Showing posts with label Sciences Po. Show all posts
Showing posts with label Sciences Po. Show all posts

May 30, 2013

Professor David Camroux, referring to a Robin Hood tax, seems to be just another applicant to the position of a Sheriff of Nottingham.

Sir, here is David Camroux, an Associate Professor of Science Po, quoting Jean Baptiste Colbert in that “the art of taxation” is taxing so that it is least noticed; writing that the FTT proposed by the European Commission could raise about €30bn to €35bn annually; and indicating it as an amount “rather small in comparison to the revenue needs of the 11 European Governments concerned”, and still he has the gall to refer to it as a Robin Hood tax, “FTT a feather in the cap for the average taxpayer”. May 30.

Sincerely as far as I am concerned Mr. Camroux is clearly only showing credentials to apply for the position of a Sheriff of Nottingham.

Perhaps one day we will find FTT as uncontroversial as VAT Camroux writes. Indeed, but was that to happen, that would just mean another regressive feather plucked from the goose average-taxpayer and put in an average European Commission bureaucrat cap.

If Professor Camroux really wants to help the average taxpayer, then what he should do is to question the revenue needs of their respective governments.

PS. There was a time that the FTT could have been a Robin Hood tax. That was when it was seen as an instrument to obtain resources from rich countries so as to help poor countries. But that was, at least, a financial crisis ago.

March 21, 2013

The first step needed to stop global finance and local economies from disintegrating.

Sir, Howard Davies and Susan Lund write about the risks of “a system where nations rely on domestic capital formation and concentrate risk in local banking system”, "Three steps to stop global finance disintegration” March 21, 2013.

I disagree. The surreptitious global capital control system imposed by the Basel Committee, with their capital requirements based on perceived risk, concentrates bank exposures, everywhere, to what is perceived as “absolutely safe”. In other words it might be more correct to say “concentrate safety in local bank system”.

Even now, while Basel II is still in effect, a German bank can lend to a triple A rated borrower anywhere, holding only 1.6 percent in capital, meaning being able to leverage 62.5 to 1 its equity, while, if lending to a “risky” German small business or entrepreneur, it needs to hold 8 percent in capital, a leverage of 12.5 to 1. That makes it impossible for the banks to allocate resources efficiently in the real economy.

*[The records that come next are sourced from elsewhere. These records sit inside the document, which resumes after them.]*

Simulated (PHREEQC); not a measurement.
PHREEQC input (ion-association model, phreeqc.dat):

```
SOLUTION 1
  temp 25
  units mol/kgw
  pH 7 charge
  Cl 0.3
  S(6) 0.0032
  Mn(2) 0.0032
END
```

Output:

And so to me the most important step the banking system needs to take is to dismantle that odious Basel regulations which favor “The Infallible”, those already favored, and discriminate against “The Risky” those already being discriminated against. That, which can be done, will be no easy task as so many imbalances have already been built into the system.

But that most probably requires firing all current bank regulators who after more than five years since the mistake must have become apparent, are not recognizing it, and indeed, with Basel III and its liquidity requirements also much based on perceived risk, are digging us even deeper into the hole.